In order to swing the momentum back into his favor, it was going to take the type of fight that carried both high risk and reward. Fortunately for Schaub, he was able to find that in knockout artist Lavar Johnson and they will throw down at UFC on Fox 5 on Dec. 8 in Seattle, Wash.
“In every fight, I feel as if my back is against the wall or I could be fired,” Schaub said. “But that is why my fighting style is the way it is. I put on exciting fights and I don’t want there to ever be a fight where people can look back on my career and say, ‘man, that Schaub fight was boring.’ That is not my style and that is why I have the fans I have. I also think that is why the UFC appreciates me the way they do.
“Is there a lot riding on this fight with Lavar? Hell yeah, man. I’m not that naïve to say there isn’t pressure riding on this fight but good things happen to good people. All I can do is train hard, bring my A game, and put it all on the line.
“I think a lot of guys in the heavyweight division are scared of Lavar. He might be the hardest-hitting fighter in the weight class but that is why I called him out. If Lavar and I reach into our tool bags I think he’ll bust out a hammer and maybe a screwdriver. If I bust into mine I have one of those crazy Swiss Army knives and all sorts of tools. That is going to be the difference in this fight. I’m a mixed martial artist and he’s a boxer.
“This fight is for the fans. I’m not going to let them down. The first thing I think about is my family and the fans. When I lose a fight, that feeling of letting everyone down is heavy. I know they want it as bad as I do and this fight is for them. He is going to have to kill me to get me out of the Octagon. I got this one and I’m not going to let anyone down.

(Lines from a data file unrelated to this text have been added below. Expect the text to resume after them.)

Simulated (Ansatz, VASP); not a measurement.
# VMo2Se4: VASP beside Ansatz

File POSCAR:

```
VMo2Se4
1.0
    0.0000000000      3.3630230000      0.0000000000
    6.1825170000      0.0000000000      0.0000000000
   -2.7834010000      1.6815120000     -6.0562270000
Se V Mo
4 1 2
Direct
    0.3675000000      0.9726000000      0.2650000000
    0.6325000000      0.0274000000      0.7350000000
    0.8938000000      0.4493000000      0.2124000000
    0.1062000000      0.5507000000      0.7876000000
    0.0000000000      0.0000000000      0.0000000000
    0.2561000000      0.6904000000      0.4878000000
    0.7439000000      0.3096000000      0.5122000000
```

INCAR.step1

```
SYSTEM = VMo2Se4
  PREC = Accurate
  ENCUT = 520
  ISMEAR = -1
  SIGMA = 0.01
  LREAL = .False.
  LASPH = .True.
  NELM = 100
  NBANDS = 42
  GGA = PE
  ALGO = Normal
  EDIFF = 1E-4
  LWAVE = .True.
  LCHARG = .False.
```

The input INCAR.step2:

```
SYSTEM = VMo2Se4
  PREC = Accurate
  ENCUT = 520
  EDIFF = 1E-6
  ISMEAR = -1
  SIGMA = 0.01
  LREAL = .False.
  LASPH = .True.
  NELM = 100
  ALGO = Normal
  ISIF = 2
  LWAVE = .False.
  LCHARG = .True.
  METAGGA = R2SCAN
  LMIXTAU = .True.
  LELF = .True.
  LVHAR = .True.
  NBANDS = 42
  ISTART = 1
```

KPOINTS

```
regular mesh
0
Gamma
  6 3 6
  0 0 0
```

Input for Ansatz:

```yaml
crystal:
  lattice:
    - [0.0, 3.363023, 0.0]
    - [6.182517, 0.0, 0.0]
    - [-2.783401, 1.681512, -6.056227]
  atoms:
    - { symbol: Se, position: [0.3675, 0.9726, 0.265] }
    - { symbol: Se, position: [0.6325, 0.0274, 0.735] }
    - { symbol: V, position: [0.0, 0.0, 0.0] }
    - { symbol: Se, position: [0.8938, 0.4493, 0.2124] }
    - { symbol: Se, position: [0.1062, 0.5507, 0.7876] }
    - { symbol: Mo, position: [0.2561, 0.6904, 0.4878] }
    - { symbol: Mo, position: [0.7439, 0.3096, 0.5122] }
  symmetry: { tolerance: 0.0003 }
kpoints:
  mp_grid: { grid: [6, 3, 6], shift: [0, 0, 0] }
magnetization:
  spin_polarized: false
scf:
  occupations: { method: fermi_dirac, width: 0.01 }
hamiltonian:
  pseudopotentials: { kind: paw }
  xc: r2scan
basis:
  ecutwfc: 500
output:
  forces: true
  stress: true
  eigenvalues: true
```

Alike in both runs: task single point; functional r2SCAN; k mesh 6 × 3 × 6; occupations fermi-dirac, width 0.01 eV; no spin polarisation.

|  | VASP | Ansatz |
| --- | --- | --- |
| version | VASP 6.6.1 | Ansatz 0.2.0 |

“I’m still relatively early into my career and I’m learning every time out. Against Ben Rothwell, my inexperience showed. I rocked him then came in kind of lazy and I paid dearly for it. I’m learning and once I get it all down; I’m telling you, brother, it is going to be a fun ride.”
As his MMA skills continue to evolve, Schaub has also traded the cold Denver weather for an ocean view in Los Angeles. The decision to relocate came from the opportunity to train in the Orange County area, a location considered by many to be the Mecca of American MMA.
Schaub splits his training time between Mark Munoz’s Reign Facility and rolling on the mats with Ryron Gracie at the Gracie Academy. On any given day, some of the best fighters in the world stroll through those gyms and Schaub is excited to learn as much as he can whenever the opportunity arises.
While the benefits of training in Los Angeles have proven perks, when it is time to fine-tune the final stages of his training, he returns to Denver to get into fight mode.
“I live full-time in L.A. and train with Mark Munoz at Reign three or four times a week. It’s about an hour drive up there that I make. The rest of the time when I’m in L.A., I’m at the Gracie Academy with Ryron Gracie. I do my everyday training in Los Angeles and then about five or six weeks out from a fight, I come to Denver and train with the usual suspects.
“I came to L.A. because I needed a change. I kind of put things in cruise control when I was in Denver where I was just going through the motions. I had to address that because it’s not my style. When I say ‘camp’ there is no ‘camp’ for me. This is a lifestyle.
"I could fight this weekend if the UFC asked me to. I’m always in shape, always ready to go, and when I come to Denver, it is to get into that fight preparation mode that’s different from my everyday training. Coming back to Denver is my way of flipping that switch.
“Out in L.A., there are so many different guys to work with and so many different coaches. Training with guys like Mark Munoz and Ryron Gracie every day is crazy. It’s beautiful out there and everything is gorgeous. Personally, I need to be near the water. I hit the gym and train every day, but in a way, going to the ocean helps me clear my head and provides an escape from the grind of training. The ocean helps me disconnect and get away when I need to.”
With the hectic grind of training and the recent rough patch he is experiencing in his career, keeping a positive perspective is crucial for Schaub. Assisting him at every turn is roommate and close friend Tim Tebow. The former Denver Bronco turned New York Jet has experienced one of the most meteoric rises in the current era of professional sports and has remained positive despite the setbacks he's had to deal with.
“You are who you surround yourself with,” Schaub said. “Tim is one of the most positive, hard-working individuals I know. He’s super-focused, determined, and always looking at the positives in every situation. That is why our friendship works.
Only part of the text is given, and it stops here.